Steven Lopez was exonerated in response to requests by both Lopez’s attorney and prosecutors. He was arrested along with five other Black and Latino teenagers in the rape and assault on Trisha Meili but reached a deal with prosecutors to plead guilty to the lesser charge of robbing a male jogger.

Meili went public in 2003 and published a book titled “I Am the Central Park Jogger.” The brutal assault put the 28-year-old white investment banker in a coma for 12 days. It was considered emblematic of New York City's lawlessness in an era when the city recorded 2,000 murders a year.

Manhattan District Attorney Alvin Bragg told a judge Monday that review of the case found that Lopez had pleaded guilty involuntarily “in the face of false statements” and under “immense external pressure.” Lopez was in court but didn’t speak.

Lopez, now 48, served about three years in prison before being released in the early 1990s. He told a judge "thank you" as he was exonerated Monday.

Five teenagers were convicted in the attack on Meili and served six to 13 years in prison. Their convictions were overturned in 2002 after evidence linked a convicted serial rapist and murderer, Matias Reyes, to the attack.

Prosecutors who reviewed the case had concluded the teenagers' confessions, made after hours of interrogations, were deeply flawed.

“A comparison of the statements reveals troubling discrepancies,” they wrote in court papers at the time. “The accounts given by the five defendants differed from one another on the specific details of virtually every major aspect of the crime.”

The Central Park Five, now sometimes known as the “Exonerated Five,” went on to win a $40 million settlement from the city and inspire books, movies and television shows.

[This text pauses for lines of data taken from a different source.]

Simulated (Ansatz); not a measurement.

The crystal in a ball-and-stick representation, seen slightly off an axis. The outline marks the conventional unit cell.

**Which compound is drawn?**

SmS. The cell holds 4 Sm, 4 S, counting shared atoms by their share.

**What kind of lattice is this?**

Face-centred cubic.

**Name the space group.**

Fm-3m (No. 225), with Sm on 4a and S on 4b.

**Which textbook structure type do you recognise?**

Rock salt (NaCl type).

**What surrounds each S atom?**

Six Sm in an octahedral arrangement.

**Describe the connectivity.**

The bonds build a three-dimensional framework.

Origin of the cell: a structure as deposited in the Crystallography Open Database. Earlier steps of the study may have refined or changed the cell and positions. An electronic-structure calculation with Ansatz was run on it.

Lopez has not received a settlement, and his case has been nearly forgotten in the years since he pleaded guilty to robbery in 1991 to avoid the more serious rape charge. His expected exoneration was first reported in The New York Times.

“We talk about the Central Park Five, the Exonerated Five, but there were six people on that indictment,” Bragg told the Times ahead of Monday's exoneration. “And the other five who were charged, their convictions were vacated. And it’s now time to have Mr. Lopez’s charge vacated.”